Boeing's 747 jet in twilight with only 1 order this year

A Boeing Co. 747 aircraft operated by Qantas Airways Ltd. lands at Sydney Airport in this file photo. The 747 is nearing the end of production as airlines switch to more fuel-efficient planes.
A Boeing Co. 747 aircraft operated by Qantas Airways Ltd. lands at Sydney Airport in this file photo. The 747 is nearing the end of production as airlines switch to more fuel-efficient planes.

CHICAGO -- Boeing's iconic 747 jumbo jet is gliding deeper into its twilight years, with a new Air Force One fleet offering the strongest sales prospect for a passenger model that no longer fits most airlines' needs.

Even as Boeing talks with Emirates about an order for the upgraded 747-8, the carrier played down the chances of a deal because it's buying 150 Boeing 777X jets. That plane will be bigger and more efficient than the current 777, a twin-engine aircraft so capable that it's cannibalizing Boeing's jumbo-jet sales.

Commercial success has proved elusive for the 747-8, the latest update to an almost 50-year-old plane known for its distinctive humpbacked fuselage. While the 747-8 is a lock to win bidding that opens this year to replace the president's fleet, waning demand for the cargo variant further imperils an assembly line that has slowed to just 1.5 planes a month.

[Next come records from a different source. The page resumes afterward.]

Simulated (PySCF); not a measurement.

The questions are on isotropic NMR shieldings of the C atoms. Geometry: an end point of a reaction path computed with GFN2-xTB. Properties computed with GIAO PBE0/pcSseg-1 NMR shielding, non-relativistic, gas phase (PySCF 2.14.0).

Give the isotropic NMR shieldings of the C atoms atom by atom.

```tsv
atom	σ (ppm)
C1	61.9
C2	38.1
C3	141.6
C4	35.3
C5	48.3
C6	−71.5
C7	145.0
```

"Air Force One is it unless a miracle happens in the airfreight business," said Glen Langdon, president of Langdon Asset Management, a San Francisco firm that has extensive experience selling used 747s and other wide-body freighters.

Discussions with Emirates were disclosed this week by John Wojick, senior vice president for sales and marketing at Chicago-based Boeing's commercial airplane unit, at the annual meeting of the International Air Transport Association in Doha. Emirates is the world's largest international airline and it operates a fleet of A380s from rival Airbus Group.

Boeing is fighting to land customers, even using trade-ins of older models to seal deals. Boeing faces a "material" accounting loss if it can't win sufficient 747 orders to recover the costs of development, according to a company filing. So far, Boeing has tallied just 51 sales for the passenger variant, known as the 747-8I or Intercontinental, since Deutsche Lufthansa AG placed the first order in 2006.

This year's 747-8 order count: one. It wasn't always so grim. Pan American World Airways announced a $525 million order for 25 of the first 747s in 1966, the start of a program that would go on to produce almost 1,500 planes.

But Boeing outdid itself with the 777-9X, the first twin- engine jet designed to carry a jumbo's haul of 407 passengers. Meanwhile, a glut of the previous 747 iteration remain parked and Boeing cut 747 production twice last year, to 18 jets a year, as the backlog dwindled.

"We expect 747-8 sales to increase with the economy, and customers flying the airplane tell us they love its strong performance," Randy Tinseth, a Boeing vice-president for marketing, said in an email. "That's why we continue to invest in the 747-8 to make it even better."